On The Day of the Wedding

by Errolyn

The dear dear went around looking for a Christmas present for me last Monday. He was on leave and we were supposed to meet at a mall for dinner. Arriving early, he figured it was a great opportunity to take some time out to shop for his wife-to-be!

When he first told me, I thought he wanted to buy something to accompany the Proposal……but no, he only wanted to give me something because we hadn't done anything for ourselves (well, I wouldn't go THAT far ;) ) recently. Which is just so sweeet!

In fact, I thought the same thing just a few days before - that we had been so busy planning for the wedding and arranging to meet vendors and obsessing about prices that we hadn't just laughed and dated…..And that is the crux of the post today - remember the romance, remember WHY you are getting married - if things don't go perfectly on the Actual Day, it really doesn’t matter - in fact it will add to your memory of the very special day. I am usually so anal about stuff like this but surprisingly, I'm quite relaxed about the Actual Day events. I have a rough idea of how I want it to run and that's about it.

Perhaps it's cos we're only having a small intimate party with close friends and family and I feel it is more manageable and I don't have to 'put on a show' for 1000 guests. These are our friends and their only thoughts and feelings and memories of the day should be that "2 people who love each other are pledging their commitment to each other and I'm there to witness it because the happy couple Want me there!". Hence, less pressure on me - I want the day to be filled with laughter, not rigid formality. I want to be myself and to be able to laugh and cry and shout and run….ooooh…my heart feels so full now as I describe how I envision it.
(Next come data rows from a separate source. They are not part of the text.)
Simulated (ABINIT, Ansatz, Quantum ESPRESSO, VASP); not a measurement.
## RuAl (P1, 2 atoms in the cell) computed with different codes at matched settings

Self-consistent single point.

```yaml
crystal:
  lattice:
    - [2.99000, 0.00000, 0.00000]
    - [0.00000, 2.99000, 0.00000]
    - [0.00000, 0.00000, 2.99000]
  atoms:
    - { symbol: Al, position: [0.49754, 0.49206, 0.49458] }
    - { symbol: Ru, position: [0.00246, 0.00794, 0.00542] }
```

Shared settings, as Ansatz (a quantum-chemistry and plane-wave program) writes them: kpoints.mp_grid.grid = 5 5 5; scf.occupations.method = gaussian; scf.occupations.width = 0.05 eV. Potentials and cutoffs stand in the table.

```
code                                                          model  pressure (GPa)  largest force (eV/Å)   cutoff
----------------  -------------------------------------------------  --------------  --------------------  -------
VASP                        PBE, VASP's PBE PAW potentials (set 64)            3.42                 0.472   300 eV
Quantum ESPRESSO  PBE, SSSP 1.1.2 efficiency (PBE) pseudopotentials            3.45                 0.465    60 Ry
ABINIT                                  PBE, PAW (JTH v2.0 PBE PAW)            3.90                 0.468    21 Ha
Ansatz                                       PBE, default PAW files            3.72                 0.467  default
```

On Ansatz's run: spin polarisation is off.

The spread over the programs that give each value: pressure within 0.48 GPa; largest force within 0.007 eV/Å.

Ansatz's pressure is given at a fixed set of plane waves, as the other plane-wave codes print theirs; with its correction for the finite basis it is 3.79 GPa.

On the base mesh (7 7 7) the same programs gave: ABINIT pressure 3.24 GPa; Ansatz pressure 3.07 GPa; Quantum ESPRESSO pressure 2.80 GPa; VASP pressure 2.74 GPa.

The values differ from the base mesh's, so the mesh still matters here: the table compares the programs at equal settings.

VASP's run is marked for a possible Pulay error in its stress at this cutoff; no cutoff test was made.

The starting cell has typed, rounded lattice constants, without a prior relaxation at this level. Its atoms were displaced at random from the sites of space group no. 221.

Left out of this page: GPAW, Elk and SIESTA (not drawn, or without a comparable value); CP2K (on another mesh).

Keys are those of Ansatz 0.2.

I want to sit next to my mum and dad and hold their hands and tell them that they have given me the world and that I don't want them to worry about me anymore because I have found someone wonderful to share my life with. I want to tell them that I miss them so much when they are not by my side and that I will always love them beyond their wildest expectations. I will tell them I am the person I am today because of them and thank them for moulding me and yet giving me the space and opportunities I needed to grow into myself.

Mum and dad have raised me well enough to recognise Ju Han for the man that he is and they have inspired in me the strength and patience and love to live with him, grow with him and accept him as he is. (Hey, people writing love story here, don't 'ahem ahem' ok!!!)

And my sis, I want to hug her and hug her and hug her and tell her I want this for her. I want her to marry a man worthy of her who will honour her, and respect her and love her. I miss her far more than she knows and am more proud of her than I can even begin to describe - yeah, this is the sis who went on ASEAN and Bachelor's and Masters' and Deans' Lists…..thank god I am the eldest I always say, for I wouldn't be able to fill her shoes.

I am blessed!

Finally, I wanna recap - don't sweat the small stuff - your life is 'waiting' for you. Go out there, grab it and run! Honestly, nobody remembers someone else's wedding 5 years from now - the only one who will remember it is YOU so choose wisely, how you want to remember yourself!

2 comments:

Anonymous said...

Am I reading the right blog here..hehe...u have grown up...LOL!
Esp when u say, don't sweat the small stuff...and not getting anal over stuff..

So sweet..love is in the air...mmm..

Errolyn said...

I think I need to remember that line everywhere I go - Don't Sweat The Small Stuff.....

is my photographer not giving me a receipt yet 'small stuff'???